Initiatives for Land, Lives, Peace at UN Climate Summit in Katowice
ILLP december 2018
19/02/2019‘We are not doing enough to prevent irreversible and catastrophic climate disruption …this is the challenge on which our generation’s leaders will be judged’. With these words, UN Secretary General Antonio Guterres opened the UN Climate Summit in Katowice, Poland in December 2018. Attending the summit as observers and technical experts was the Initiatives for Land, Lives, Peace (ILLP) delegation, Irina Fedorenko, Patrick Worms, Rishabh Khanna and Alan Channer.
The winter air of Katowice has the faintly sweet odour of damp smog. 80% of private homes in the European Union that use coal for heating are Polish. There was consternation that a global climate summit could be hosted by a nation whose energy policies ignore global warming. Nevertheless, the welcome given by the Polish government to the 30,000 conference delegates was unequivocal and the event very well organised.

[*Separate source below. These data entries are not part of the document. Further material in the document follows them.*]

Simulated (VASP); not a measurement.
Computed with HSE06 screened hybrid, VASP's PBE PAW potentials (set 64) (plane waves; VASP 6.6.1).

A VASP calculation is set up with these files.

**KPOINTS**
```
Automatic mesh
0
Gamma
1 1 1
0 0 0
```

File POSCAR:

‘Think of that evening back in 2015 [in Paris],’ said the President of the Summit, Polish Secretary of StateMichal Kurtyka. ‘We agreed in Paris we will do it, but we did not agree on how to do it. Katowice is about agreeing a set of guidelines to unlock global, just and transparent action. The spirit of Paris is here. Let us live up to it.’
Tensions erupted at the Summit when the United States, Russia, Saudia Arabia and Kuwait said they would only ‘take note’, rather than ‘welcome’, the recommendations of the Intergovernmental Panel on Climate Change, a report drawing on the conclusions of 6000 scientific studies.
UN Secretary General Antonio Guterres intervened again, urging everyone that “To waste this opportunity would compromise our last best chance to stop runaway climate change. It would not only be immoral, it would be suicidal.” Europe and scores of developing countries responded positively, pledging to toughen their existing commitments to reduce greenhouse gas emissions in an effort to prevent average global temperatures from rising a further 1.5C.
It became very clear that effective dialogue and relationship-building is needed at all levels. The trust gap between Global North and Global South remains wide. More positively, countries that may not be talking to each other about some things, such as India and Pakistan, are talking to each other about climate.
The ILLP team presented on the theme of ‘Trust – the essential ingredient for bountiful landscapes and climate resilience’ to a full house at the pavilion of the African Development Bank.
In her introduction, Louise Brown from Namibia, Coordinator of the Africa Climate Change Fund, spoke of her personal experience at the Caux Dialogue on Land and Security and the mixture of participants – scientists, policy makers, farmers, grassroots activists, faith leaders, economists, peacebuilders – whom she had encountered there, and which made it ‘unique’.
We spoke of community-based approaches in Africa to manage trees in forests and agricultural landscapes so that they can absorb huge amounts of carbon dioxide from the atmosphere; the role of new technologies, like drones planting mangroves in Myanmar, and the role of new financial mechanisms to achieve the necessary investment in land restoration.
There was a flurry of questions, including one, from a Mexican, on how you build trust between outsiders and indigenous peoples. We emphasised the importance of the outsider ‘embodying trust’ in his/her relations with indigenous communities.
Louise Brown concluded the ‘inspiring’ event with warm thanks to the ILLP team and the Caux Dialogues on Land and Security (CDLS).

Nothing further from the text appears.